The theft of my tool box, from my truck parked overnight on the street in Berkeley, California, was a good opportunity to learn.
LEARNED
Know what’s in your box and know your insurance. Homeowner’s insurance would have covered some of the loss had the loss not been entirely related to my profession. Does your ‘business’ (presumably your DBA) have separate insurance for theft? Possibly not worth it, so I remain ‘self-insured,’ which is UPS and FedEx’s term for uninsured.
I spent a good chunk of my annual GDP replacing things that should never, in the course of normal use, need replacing. Those PBMA discounts came in real, real, handy.
That happened on a tight timeline, since racing is never far away on the calendar. By Sea Otter, I had only to pick up the final touches. And what a great get-together Sea Otter is. I had three athletes racing the road events, and all of Saturday to chill and chat with PBMA members and the curious at our shared space with VanDoIt.
The team got a W on Sunday’s circuit race at WeatherTech Raceway, which capped the week off nicely.
Monday after Sea Otter found The Team in the wind tunnel built by our equipment sponsor in Morgan Hill, CA. Not my first tunnel, but the fact that this one is run entirely by cyclists and for the betterment of cyclists (and their equipment), makes it head-and-shoulders better than the rest. It also incorporates fitting (with the same professionals that attended our earlier training camp) and a Human Performance Laboratory for integrating threshold testing into the process. The biggest ‘test,’ of course, is of the mechanic, having to re-configure a tricky cockpit in a fish bowl with the bike attached firmly to the floor while many highly-paid technicians look on. And again. And again. For added fun, while working, you have to be either entirely on or entirely off the plate that the bike is secured to, since the entire thing is a calibrated strain gauge…

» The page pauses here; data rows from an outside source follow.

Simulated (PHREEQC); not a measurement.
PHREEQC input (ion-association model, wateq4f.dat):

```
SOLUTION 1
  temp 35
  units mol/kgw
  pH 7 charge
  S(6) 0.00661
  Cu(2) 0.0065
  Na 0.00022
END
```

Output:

Next up was Barrio Logan, a long-running San Diego criterium, where The Team showed that they were learning to race together and communicate, going 1, 2, 3.
The following morning, we set off in all vehicles for Silver City, New Mexico, and the 33rd Tour of The Gila.
NON-BIKE WORK
The Team were considerate enough to award their ‘Rider of the Day’ belt to myself and my two part-time staff for some work done on a tight deadline before and at Gila. That didn’t reflect, however, the bulk of the job; sponsor relations (both happy and more challenging), inventory management, logistics, and truck driving. The big diesel that The Team own was taken to the shop for a warranty issue just before ToTG and could not make the journey. It isn’t easy to rent a truck that can tow, but we found one and hooked it up. It was a new F250 with all the correct bits, but it had not been programmed to use them. No EBC and no trailer lights. It took 3 trucks, plus one that never left the rental lot, to get us to Silver City, and the one that got us there spent 3 days in the dealership’s garage.
This ‘job’ isn’t really about dialing race bikes, although that is at its core. This is constant lateral thinking and problem solving. To that end, I am very grateful to have the support of my staff mechanics and some great Team Management behind me. China is next, for two races during a two-week trip. Hopefully, problems will need solving there, too.
Between this writing and China, I will be at the Women’s Tour of California in a non-mechanic capacity and hope to see the global diaspora of truck-driving 4mm-hex-spinning Professional Bicycle Mechanics© and maybe coax some stories from more of them for you.